Mutations on S3-backed MergeTree tables in ClickHouse have very different cost profiles depending on whether the mutation can use the primary index. This article walks through measured behavior on a 700 million row table, explains why the difference is so large, and gives practical guidance on table design and operations.

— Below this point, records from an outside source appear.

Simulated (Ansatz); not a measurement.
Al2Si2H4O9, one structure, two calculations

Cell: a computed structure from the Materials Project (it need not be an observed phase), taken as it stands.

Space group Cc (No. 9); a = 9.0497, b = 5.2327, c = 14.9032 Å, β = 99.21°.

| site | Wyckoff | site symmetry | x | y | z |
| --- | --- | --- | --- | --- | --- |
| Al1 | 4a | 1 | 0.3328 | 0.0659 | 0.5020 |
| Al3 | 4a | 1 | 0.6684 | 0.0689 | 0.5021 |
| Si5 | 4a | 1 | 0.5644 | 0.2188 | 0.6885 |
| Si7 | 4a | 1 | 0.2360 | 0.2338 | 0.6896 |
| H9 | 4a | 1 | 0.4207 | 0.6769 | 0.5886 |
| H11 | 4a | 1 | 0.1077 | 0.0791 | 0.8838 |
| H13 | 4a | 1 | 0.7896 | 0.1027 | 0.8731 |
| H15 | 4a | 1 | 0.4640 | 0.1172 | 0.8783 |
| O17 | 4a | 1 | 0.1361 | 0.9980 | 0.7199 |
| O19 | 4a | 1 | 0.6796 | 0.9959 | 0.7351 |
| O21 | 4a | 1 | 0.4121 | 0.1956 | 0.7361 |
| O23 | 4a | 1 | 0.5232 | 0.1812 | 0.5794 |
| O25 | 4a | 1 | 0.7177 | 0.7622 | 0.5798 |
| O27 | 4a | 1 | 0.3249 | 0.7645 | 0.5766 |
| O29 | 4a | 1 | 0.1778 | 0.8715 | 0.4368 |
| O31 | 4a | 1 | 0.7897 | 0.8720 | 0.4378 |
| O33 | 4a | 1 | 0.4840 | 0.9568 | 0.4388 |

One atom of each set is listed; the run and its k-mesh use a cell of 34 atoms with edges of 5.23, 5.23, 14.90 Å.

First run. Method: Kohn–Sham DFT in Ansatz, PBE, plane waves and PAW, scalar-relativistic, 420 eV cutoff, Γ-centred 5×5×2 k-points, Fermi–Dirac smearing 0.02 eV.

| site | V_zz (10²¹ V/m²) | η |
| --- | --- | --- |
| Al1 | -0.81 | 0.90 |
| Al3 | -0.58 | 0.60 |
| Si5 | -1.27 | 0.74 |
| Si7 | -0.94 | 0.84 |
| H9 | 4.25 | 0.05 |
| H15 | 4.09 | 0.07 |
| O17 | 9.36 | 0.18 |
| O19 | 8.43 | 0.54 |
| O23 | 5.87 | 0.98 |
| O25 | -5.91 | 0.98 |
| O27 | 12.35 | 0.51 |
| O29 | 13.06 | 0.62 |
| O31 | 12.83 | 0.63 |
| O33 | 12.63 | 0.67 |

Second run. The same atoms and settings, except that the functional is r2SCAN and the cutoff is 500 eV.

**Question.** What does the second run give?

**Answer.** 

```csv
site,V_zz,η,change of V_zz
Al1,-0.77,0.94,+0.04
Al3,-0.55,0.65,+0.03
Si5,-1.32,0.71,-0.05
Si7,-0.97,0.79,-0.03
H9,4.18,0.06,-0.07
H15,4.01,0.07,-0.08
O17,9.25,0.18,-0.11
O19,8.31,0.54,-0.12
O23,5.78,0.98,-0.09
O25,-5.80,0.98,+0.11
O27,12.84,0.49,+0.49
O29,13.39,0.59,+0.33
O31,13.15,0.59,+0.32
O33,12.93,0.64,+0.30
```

Why Mutations Matter on S3
A ClickHouse mutation is not an in-place update. The engine rewrites the affected parts to apply the change and atomically swaps the new parts in. On local disk this is expensive but bounded by your SSD throughput. On S3 the same operation translates into network traffic that you pay for, both in time and in bucket request charges. Understanding the read and write volumes of a mutation lets you make informed decisions about table design and DML strategy.
Test Setup
The reference benchmark uses a table with 700 million rows distributed across 70 partitions on an S3 disk, with merges disabled to isolate mutation behavior from background activity. The storage policy includes both a default local disk and an S3 disk with prefer_not_to_merge enabled.
Schema:
- Column
A(Int64): ~2.22 GiB compressed, included in the primary key - Column
S(String): ~2.33 GiB compressed, not indexed - Column
D(Date): ~5.09 MiB compressed - Total table size on S3: ~4.58 GiB
Mutation by Primary Key
A delete that filters on the primary key column A runs efficiently:
ALTER TABLE t DELETE WHERE A = 42;
Measured behavior:
| Metric | Value |
|---|---|
| Duration | ~17 to 19 seconds |
| S3 reads | ~23 MiB |
| S3 writes | ~27 KiB |
The primary index lets ClickHouse skip most granules. Only the granules that potentially contain matching rows are read and rewritten. Because the matching rows are a small fraction of the data, the output is tiny.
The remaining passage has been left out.